Walt Cunningham in Orbit

Walt Cunningham in orbit

Walt Cunningham in the pure oxygen environment on board Apollo 7.

Not long after President Kennedy promised America the Moon on May 25, 1961, NASA released a Request for Proposals to industry contractors hoping to build the spacecraft that would take men to the Moon. Included in the proposal was the provision that the spacecraft environment be a mixed gas one, an oxygen-nitrogen atmosphere akin to the air we breathe. In November of 1961, NASA awarded North American Aviation the coveted Apollo contract, and this winning proposal included this mixed gas environment.

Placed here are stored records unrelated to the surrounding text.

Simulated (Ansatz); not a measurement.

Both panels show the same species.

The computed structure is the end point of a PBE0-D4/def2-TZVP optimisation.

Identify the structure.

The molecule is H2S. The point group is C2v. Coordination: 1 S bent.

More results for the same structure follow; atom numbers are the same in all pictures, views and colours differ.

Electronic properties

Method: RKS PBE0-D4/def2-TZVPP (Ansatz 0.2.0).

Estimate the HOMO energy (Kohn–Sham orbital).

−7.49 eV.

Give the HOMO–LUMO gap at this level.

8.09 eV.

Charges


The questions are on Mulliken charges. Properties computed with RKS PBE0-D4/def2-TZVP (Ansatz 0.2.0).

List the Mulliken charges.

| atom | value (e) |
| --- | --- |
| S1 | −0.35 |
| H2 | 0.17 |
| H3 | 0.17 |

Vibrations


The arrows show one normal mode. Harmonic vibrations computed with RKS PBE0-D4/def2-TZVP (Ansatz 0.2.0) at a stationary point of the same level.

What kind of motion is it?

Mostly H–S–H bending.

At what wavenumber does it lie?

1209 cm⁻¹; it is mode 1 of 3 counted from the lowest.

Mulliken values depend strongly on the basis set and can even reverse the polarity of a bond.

But a year later NASA changed its mind. As the pieces of Apollo were starting to take shape, weight was fast becoming an issue. Weight is a huge consideration for any mission leaving the Earth. A heavier spacecraft needs a bigger booster to get it off the ground, but if that booster is too big it won’t be able to lift itself off the ground, too. In the case of Apollo, the first stage of the Saturn V rocket had to lift itself and everything on top of it — the second and third stages as well as the command-service and lunar modules — off the ground. Any additional weight at the top of the stack would demand more pounds of thrust at the bottom to get the whole thing on its way to the Moon.

Apollo 9's launch

Apollo 9’s Launch

The massive Saturn V takes the Apollo 9 command-service and lunar modules into orbit… you can barely see them in this picture the rocket it so much bigger than its payload!

NASA realized that the tanks needed to hold both oxygen and nitrogen along with the associated hardware and plumbing to deliver the gases into the crew cabin came with a significant weight penalty. Not to mention it was complicated. Managing the dual gas environment meant developing a sophisticated sensing system able to detect and react to minute changes in the gas balance, a system that would add weight. A single gas environment, on the other hand, was much simpler and lighter needing only a sensor to monitor that the cabin was remained properly pressurized. Lighter and simpler trumped heavier and more complicated, and NASA reversed its initial decision. Apollo would go to the Moon using pure oxygen in the crew cabin.

North American wasn’t keen on the change. For the contractor, the simplicity of a single gas system wasn’t worth the risk. North American knew — as did many engineers at NASA — that a spark in a pure oxygen environment could quickly grow into a raging fire. NASA countered by pointing to the pressure onboard the spacecraft. At just five pounds per square inch, the density was so low that even a pure oxygen environment wouldn’t support a fire a trained crew couldn’t handle. Not to mention, by this point in mid-1962, NASA had launched four Mercury missions using pure oxygen in the cabin without incident. Why change something that wasn’t broken? There was no need to further complicate a spacecraft on a complicated lunar mission.

Apollo boilerplate

Apollo Boilerplate Command Module

Apollo Boilerplate Command Module #6 after a pad abort test on November 7, 1963.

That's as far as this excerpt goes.